In conversation with The Times of Israel Thursday, he said he doesn’t personally need the recognition.
He compared Jews helping fellow Jews during World War II with going on a hike with a friend.
“When you go on a hike with friends and one breaks a leg, the other friends help. When you are in something together, you help each other,” said Karshai.
All the Jews were facing the same terrible consequences, the same terminal fate, which made them part of the same group, he said.
Non-Jews, on the other hand, said Karshai, had a choice of facing mortal danger or trying to keep their heads down and survive.
“The punishments for Jews were so harsh, it didn’t matter if you helped or not — you would be killed anyway. A non-Jew, however, if he helped a Jew, he put in danger his life, his property, his family,” said Karshai.
Yad Vashem, Israel’s premier institution for Holocaust studies, would seem to agree with Karshai’s assessment.
“Almost all survivor testimonies describe instances of help extended by one Jew to another. These awe-inspiring expressions of courage, self sacrifice and solidarity deserve to be documented, researched and imparted, and Yad Vashem is committed to dealing with this topic in all its manifold activities, including on our website, in our educational, commemoration and research work and more. For example, the Yad Vashem Library contains over 1180 items that have been classified with the subject ‘Relief and Rescue by Jews,'” wrote a Yad Vashem spokesperson in an email.

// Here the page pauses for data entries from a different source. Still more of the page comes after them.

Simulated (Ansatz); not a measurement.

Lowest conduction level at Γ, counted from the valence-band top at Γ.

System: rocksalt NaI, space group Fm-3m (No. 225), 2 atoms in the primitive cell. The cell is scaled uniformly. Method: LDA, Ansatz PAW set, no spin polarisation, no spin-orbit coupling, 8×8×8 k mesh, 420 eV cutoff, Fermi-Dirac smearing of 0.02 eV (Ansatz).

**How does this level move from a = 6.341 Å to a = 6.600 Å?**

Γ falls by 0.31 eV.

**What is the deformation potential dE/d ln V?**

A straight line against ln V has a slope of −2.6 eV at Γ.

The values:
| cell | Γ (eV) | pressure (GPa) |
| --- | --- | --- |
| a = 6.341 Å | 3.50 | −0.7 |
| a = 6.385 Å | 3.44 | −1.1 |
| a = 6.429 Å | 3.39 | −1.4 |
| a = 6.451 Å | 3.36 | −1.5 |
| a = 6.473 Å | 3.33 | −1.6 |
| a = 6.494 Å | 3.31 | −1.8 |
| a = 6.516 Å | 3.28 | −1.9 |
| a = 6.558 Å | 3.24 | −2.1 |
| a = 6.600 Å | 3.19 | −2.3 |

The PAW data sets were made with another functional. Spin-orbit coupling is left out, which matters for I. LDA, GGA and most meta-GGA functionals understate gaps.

“However it is practically impossible to define criteria which will enable to decide what act of help deserves special distinction or a medal. With non-Jews the basic criterion is the element of risk to the rescuer. i.e., a person who knowingly chose to put himself or herself in danger and chose to leave the safety of the bystander’s position and identify with the victims to the extent of being willing to share their fate,” she wrote.
All Jews were in mortal danger. “Helping fellow Jews could have augmented that danger in a particular instance, but evading danger altogether was not an option,” she wrote.
To this, Holocaust survivor Roet said this week, “Our committee of action decided to deal only with Jews who did over and above to rescue other Jews.”
In Washington, DC, the United States Holocaust Memorial Museum’s Miles Lerman Center for the Study of Jewish Resistance awarded 18 Jews with Medals of Resistance from 1994 until 2004. The award stopped, but research on the subject continued.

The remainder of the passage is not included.